So on Thursday night my flight from Ishigaki landed safely in Osaka. After a 50 minute train ride, I arrived at Osaka’s Namba station, just a five minute walk from the Fraser Residences, home for the next couple of nights. I grabbed a Tonkatsu sandwich from Family Mart and checked in. My apartment comes with a washing machine which is much needed, and an HD cable tv service. Flicking it on I saw an episode of Columbo I’d never seen before! In Japanese. One button press later though and I was enjoying it with the original sound. I stayed up until 2am watching that, which probably explains why I slept in the next morning.
Osaka – previously Japan’s capital – is famous for its food, and my first stop on Friday was apparently the best place to sample okonomiyaki – a savoury pancake which is a speciality of Osaka. Kiji restaurant was located in the Blue Sky Building, a bit of a walk from Umeda station. Everything I’d read about it said that you could spot it easily from the queues outside, but when I arrived in the basement complex of restaurants, there was no queue to be seen anywhere.
I wandered round the maze of small restaurants until using my hiragana reading skills I spotted きじ – or Kiji. It looked completely closed up.
I was just about to leave when I thought ‘hang on, I’ve come this far, I might as well try the door’. The door slid open and suddenly I was in a tiny room with a couple of tables, an aroma of hot egg and pork, and two chefs behind a counter. What I took to be the man in charge (the older chef) came over and asked where I was from. “Scotorando-jin desu ka” I replied. I’m from Scotland. “I will make you my speciality” was his reply. Sweet! Or savoury as it turned out.
Back behind his hotplate, the chef artistically combined egg, noodles, bacon and prawns before topping it with mayonnaise and what looked like Tonkatsu sauce. It was served steaming hot on my own individual hotplate and with a mini spatula and the obligatory chopsticks.
It was tasty – very, very tasty. “Oishi desu!” (It’s delicious) I told the chef who smiled and nodded in appreciation. It was also very very filling. After I’d finished he wiped clean my spatula and handed it to me as a souvenir to keep. Nice! A meal I will definitely remember – and the grand cost? About £3.90. You wouldn’t get that in London!
Next I headed to HEP5 – an achingly trendy shopping centre which was full of Osaka hipsters. But the attraction I’d come for was to be found on the roof….
The big wheel on top of the centre rises 106 metres in the air. I had my photo taken in front of one of those cheesy green screens and then headed into the capsule. It was slightly disconcerting as my cabin left the building.
106 metres is very high up indeed. People really did look like ants and from the air it was surprising just how similar all of Osaka looked. It was interesting – for the first two minutes – maybe a big wheel isn’t a thing to be done by a solo traveller! Landing back on terra firma (eventually, the wheel went very slowly) I said thanks but no thanks to my green screen photo (I thought I looked a bit sad posing on my own!) and headed to an Osaka sight which has became famous amongst me and my friend G. Osaka Station’s water clock.
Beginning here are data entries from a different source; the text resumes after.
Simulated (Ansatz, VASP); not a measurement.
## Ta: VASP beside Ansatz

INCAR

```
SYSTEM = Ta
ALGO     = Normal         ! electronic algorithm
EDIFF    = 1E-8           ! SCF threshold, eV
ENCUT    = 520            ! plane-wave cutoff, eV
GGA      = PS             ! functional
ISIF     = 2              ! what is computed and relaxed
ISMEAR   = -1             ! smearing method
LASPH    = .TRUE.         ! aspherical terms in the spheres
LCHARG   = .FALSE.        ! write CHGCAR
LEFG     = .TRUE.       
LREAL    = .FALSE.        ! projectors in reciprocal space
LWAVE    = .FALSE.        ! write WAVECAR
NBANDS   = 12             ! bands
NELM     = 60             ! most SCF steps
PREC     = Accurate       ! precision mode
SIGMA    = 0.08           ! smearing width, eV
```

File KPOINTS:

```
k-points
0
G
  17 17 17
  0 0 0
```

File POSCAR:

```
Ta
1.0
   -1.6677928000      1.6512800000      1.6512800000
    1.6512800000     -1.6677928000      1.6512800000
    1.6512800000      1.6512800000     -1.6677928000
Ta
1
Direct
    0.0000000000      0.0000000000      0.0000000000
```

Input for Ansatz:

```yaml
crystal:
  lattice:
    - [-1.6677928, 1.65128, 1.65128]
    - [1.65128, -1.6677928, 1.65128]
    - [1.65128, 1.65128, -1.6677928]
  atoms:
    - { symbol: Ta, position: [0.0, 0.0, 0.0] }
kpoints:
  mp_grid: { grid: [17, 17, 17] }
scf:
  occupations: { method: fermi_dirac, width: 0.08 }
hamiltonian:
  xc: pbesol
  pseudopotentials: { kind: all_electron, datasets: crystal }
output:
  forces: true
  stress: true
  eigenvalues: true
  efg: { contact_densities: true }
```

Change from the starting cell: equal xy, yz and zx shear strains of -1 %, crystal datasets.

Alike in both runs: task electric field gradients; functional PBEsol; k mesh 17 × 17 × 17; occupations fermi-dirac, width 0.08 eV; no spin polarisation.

If you haven’t seen it, you can watch a video here, it is pretty amazing. Unfortunately when I got there there seemed to be some government initiative taking part right next to it including a tennis ball mascot and a friendly looking cuddly samurai. So it was a bit mental and hard to get near. But I saw it I guess!
Next up was Bow Wow Experience Cafe on Dotomburi – a place where you can relax and enjoy coffee and a snack while meeting the cafe’s friendly dogs. Except you can’t anymore – after trying for ten minutes to find it, some googling revealed it’s now the pasta cafe I had walked past a dozen times – and it no longer has dogs.
So then I decided to head off exploring Osaka’s shopping street – Shinsaibashi. After my dog let down I consoled myself with a coffee at possibly the nicest Starbucks I have ever seen – one inside a Tetsuya store. It had loads of books and was a welcome escape from the hectic streets outside for half an hour.
Then it was back to shopping. I walked and looked around stores and walked and walked.
I saw the famous Osaka landmark the Gilco man, visited Tokyo Hands (a brilliant chain for weird stuff) and then headed to McDoruando for dinner.
I felt exhausted. Checking my fitbit I saw I had walked 29,000 steps today – or twelve miles. No wonder I was knackered!